For almost 150 years it kept some of Australia’s most infamous criminals contained behind its towering sandstone walls and razor wire fencing. These days, however, Maitland Gaol welcomes a far more law-abiding crowd through its foreboding iron gates.
Thousands of visitors from all over the world flock to the commanding convict-built structure every year to explore the fascinating, frightening and sometimes far-fetched sounding stories of what life was like behind its grim stone walls.
The award-winning tourist attraction is one of around a dozen historic gaols and similar sites that are now open to the public across Australia, providing an insight into the country’s prison system, as well as many other aspects of early life in the colony.
Positioned prominently on top of a hill in East Maitland, Maitland Gaol was built in the mid-1800s using sandstone sourced from the local area including Morpeth and Farley. The foundation stone was laid in 1844, with the first prisoners incarcerated in the multi-building complex in December 1848.

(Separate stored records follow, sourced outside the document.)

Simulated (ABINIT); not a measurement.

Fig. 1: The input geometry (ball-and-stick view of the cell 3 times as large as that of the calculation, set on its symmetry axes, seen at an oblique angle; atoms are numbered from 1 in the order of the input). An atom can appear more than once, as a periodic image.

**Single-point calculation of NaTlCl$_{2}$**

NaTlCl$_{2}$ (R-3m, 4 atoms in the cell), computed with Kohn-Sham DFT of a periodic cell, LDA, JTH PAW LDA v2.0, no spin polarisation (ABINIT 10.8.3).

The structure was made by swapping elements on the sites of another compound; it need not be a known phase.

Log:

The gaol was built over several stages between 1844 and 1900, with much of the masonry work carried out by prisoners. While some additions and alterations were undertaken in the late 1960s and ’70s, the closure of the gaol was announced in 1996 as part of an upgrade to the state’s prison system. It was determined that security at the site no longer met community expectations, while the overall conditions were considered unsuitable and the cost of operating the antiquated facility was excessive.
Maitland Gaol closed as a maximum security prison on January 29, 1998, with the honour of being Australia’s oldest structure in continuous use as a gaol. Thirteen months later Maitland City Council was awarded a 50-year lease for the site, with plans to adaptively reuse the Gaol as a museum. The Gaol was also added to the State Heritage Register in 1999.
Over the years since being reopened as a tourist attraction, a number of guided tours have been developed at the Gaol, with themes covering everything from crimes of passion to daring escapes.
There is certainly plenty of source material to draw from for the tours, with the Gaol housing some of the country’s most notorious criminals at one time or another. Previous ‘guests’ included Sydney underworld figure Arthur 'Neddy' Smith, John Travis and the Murphy Brothers, who were convicted of the murder of 26-year-old nurse Anita Cobby, bank robber Darcy Dugan and backpacker serial killer Ivan Milat.
A total of 16 executions (carried out as public hangings until 1861) were enacted on the Maitland Gaol site between 1843 and 1897, including 13 for murder and three for rape, while the last corporal punishment in NSW – the whipping of an inmate – occurred at Maitland in 1905.
The Gaol was also the site of numerous daring escapes, with almost 40 attempts made throughout its history, although most of them failed.
The last recorded escape plot, on May 17, 1997, was thwarted before it even began after drug baron George Savvas, Milat and two other prisoners planned to overpower the prison officer in A Wing, steal his keys and use them to gain access to the general yard. From here they would have escaped over the wall to a car waiting for them on the other side. However, increased security regulations meant the plot was uncovered before it could be put into action.
Not surprisingly, the ex-warder and ex-inmate guided tours are among the Gaols’ most popular offerings, providing a unique perspective into life behind bars with stories that are not for the faint-hearted.
Among those who believe, Maitland Gaol is said to be the most haunted site in the Hunter, making its regular ghost tours another popular activity for those curious about the paranormal.